The Meaning of Masonic
Past Grand Master, P Gd Secty, Nova Scotia
The obligation is the turning
point of every degree; it makes a man an E.A.; a F.C.; a M.M.
As early as 1738, objection
was taken to an oath of secrecy taken on the Holy Bible and a few years
later in 1757, the Synod of Seceders of Scotland condemned the Masonic Order
on five grounds, namely; that it is on oath of secrecy; secondly that such
an oath is considered by Freemasons as paramount to the laws of the land;
thirdly, that such oaths are administered before the secrets of Freemasonry
are communicated; fourthly that they are accompanied by certain
objectionable ceremonies, and lastly that to each is attached a penalty
which is ridiculous and absurd. Is there anything in these criticisms?
What is an oath or
obligation? The word "obligation" comes from a Latin word obligatio - a
binding to, a tie. The same root lig is to be found in the words, ligament
and religion. An obligation is more than an oath, it is more than a vow, it
combines both. An obligation is a promise made solemnly and under the
penalty or sanction of one's religious belief.

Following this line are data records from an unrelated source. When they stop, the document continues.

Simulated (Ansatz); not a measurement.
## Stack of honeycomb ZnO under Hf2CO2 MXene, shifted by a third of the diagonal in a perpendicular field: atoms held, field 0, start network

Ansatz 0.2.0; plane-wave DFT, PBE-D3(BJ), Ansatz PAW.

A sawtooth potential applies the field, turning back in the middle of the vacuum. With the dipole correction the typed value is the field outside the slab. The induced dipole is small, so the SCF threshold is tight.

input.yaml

Let us now consider the five
objections made: - First, "Freemasons require oaths of secrecy"
An oath cannot be
objectionable or open to criticism unless immoral; nor simply because it
imposes secrecy, or the performance of a good action, or requires the person
who takes it to refrain from something objectionable, or obliges one to do
something which is not forbidden by Divine or human law. Where the time,
place and circumstances do not involve levity or profanity or crime, an oath
of secrecy; or of obedience, or to be truthful, and calling on God to be a
witness or to punish one for its violation is incapable by any perversion of
Scripture or of reasoning to be regarded as criminal or immoral. Calling on
God to witness is a recognized part of all oaths, and calling down God's
wrath for its violation is implied even if not expressed.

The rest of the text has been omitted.